Sometimes it's hard to resist the urge to fix something that's not broken. The stock fuel sensors on Van's aircraft are float-type resistive or possibly magnetic angle sensors (why is the word "sender" typically used? did someone mis-speak years ago and it stuck? weird.) These work ok, but have a few issues I'd like to address.
About 1/3 of the capacity cannot be measured. Because of the tank shape and wing dihedral, the float is held against the top of the wing for a portion of the tank's capacity.

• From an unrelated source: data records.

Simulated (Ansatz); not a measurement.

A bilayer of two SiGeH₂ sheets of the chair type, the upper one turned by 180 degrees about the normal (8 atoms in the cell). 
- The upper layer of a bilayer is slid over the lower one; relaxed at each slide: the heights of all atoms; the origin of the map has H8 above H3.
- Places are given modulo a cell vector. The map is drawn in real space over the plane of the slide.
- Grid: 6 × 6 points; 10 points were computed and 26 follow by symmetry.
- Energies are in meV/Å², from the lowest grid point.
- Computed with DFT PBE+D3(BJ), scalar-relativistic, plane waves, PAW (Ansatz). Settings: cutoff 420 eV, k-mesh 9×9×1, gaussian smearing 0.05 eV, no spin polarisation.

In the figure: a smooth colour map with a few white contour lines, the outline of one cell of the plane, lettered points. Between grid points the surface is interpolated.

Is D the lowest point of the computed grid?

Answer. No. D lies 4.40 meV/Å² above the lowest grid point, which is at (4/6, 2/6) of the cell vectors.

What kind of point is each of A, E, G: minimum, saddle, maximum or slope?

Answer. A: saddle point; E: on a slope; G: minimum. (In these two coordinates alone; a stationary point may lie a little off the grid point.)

Float sensors are not very accurate.
Ok, on to capacitive sensors. Every product on the market that I found for sale used a single capacitor to sense depth. If all you're going to use is 100LL this can work ok, but the moment you start using auto gas, especially with non-trivial amounts of ethanol, the calibration will be completely wrong. This is due to the low dielectric constant of gasoline relative to ethanol, especially if the ethanol has absorbed some amount of water.
To address this we will be adding a capacitor plate at the bottom of the tank to sense the dielectric constant of the fuel.
In order to be able to sense the top 1/3 of the tank that would typically just show as "full" we'll add a plate at the "top", outboard past the fuel cap.
This brings us to the circuitry. Dynon sells a capacitance-to-voltage converter for the now-unavailable Van's capacitive plates, but it doesn't have the compensation input for the plate sensing the dielectric constant. Oh well, I'll just make my own.
Below we have a custom 4-input capacitance sensor along with an AVR and UART-to-RS232 converter. This 28-bit resolution chip shows a repeatable change of about 140,000 counts using a test sensor submerged in vegetable oil which has a dielectric constant similar to gasoline.
More updates on the in-tank plates to come later...